When a stop sign is detected, the power immediately drops to zero to stop the model railcar. When a reverse sign is detected, program will reverse the model railcar’s moving direction by setting digital inputs IN1 to zero, and IN2 to one on the Arduino L298n motor driving module so that the model railcar can immediately reverse, and also increase its power by 10% to quickly move away from its original direction.

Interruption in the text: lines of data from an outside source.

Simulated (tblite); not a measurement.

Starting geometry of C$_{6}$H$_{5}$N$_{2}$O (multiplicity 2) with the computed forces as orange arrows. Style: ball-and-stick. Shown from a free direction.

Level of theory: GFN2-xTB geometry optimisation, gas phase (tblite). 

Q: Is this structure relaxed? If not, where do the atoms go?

In the experiment, we deployed four predefined signs to do the full functional verification. The railcar first detected the acceleration sign and it did accelerate accordingly. Then it detected the deceleration sign, and the speed was slowed down as expected. Followed by its detection of the reverse sign, the train shortly stopped and turned around to move in the opposite direction. When the railcar was moving in the opposite direction, the camera was in its tail. When the tail camera detected both deceleration and acceleration signs again, the railcar had according responses. It kept moving until the camera detected a stop sign and the railcars immediately stopped. The camera perspective film of full functional experiment is available at https://www.youtube.com/watch?v=6QnGb2CMvwc (accessed on 31 January 2019) [31]. The bystander perspective film of full functional experiment is available at https://www.youtube.com/watch?v=TZ-kg4dFVjM (accessed on 31 January 2019) [32].

Therefore, experimentation successfully verified the proposed method of unmanned railcar motion control based on real-time image recognition.

With analyses of kinematics, we can properly deploy the motion command signs of acceleration, deceleration, reverse and stop along the trackside to control the motion of railcars.

4.2. Manual Command Input Interface

In addition, users can manually operate the motion of the model railcar through the command input interface. By clicking an “a” on the input interface, the power to drive the railcar will be increased by 10%. At the same time, three parameters N, PWM and V (voltage) will be displayed on the interface to show the current power setting of the model railcar. N is the ratio of current power setting to full power. For example, since the resolution of PWM is 8 bits, the PWM is encoded from 0 to 255. When N = 0.75, this means that 75% of available power is driving the model railcar ($\mathrm{PWM}=255\times 0.75\cong 192$).

Similarly, the full power supply to drive the model railcar is 15V. Therefore, V = 11.25 also means the driving power is 75% ($15\times 0.75=11.25$). When the power setting reaches to the maximum ratio of 0.95, continuing to click on “a” will not increase the speed of model railcar. Similarly, by clicking a “d” on the input interface, the power to drive the railcar will be decreased by 10%.

When the power setting reaches the minimum ratio of 0.35, keeping on clicking the “d” cannot further decrease the speed of model railcar. By clicking an “s” on the input interface, the model railcar will stop immediately. By clicking a “t” on the input interface, the model railcar will immediately reverse and also increase power by 10% to move away from original direction. Please refer to Figure 10 for above manual power setting operations.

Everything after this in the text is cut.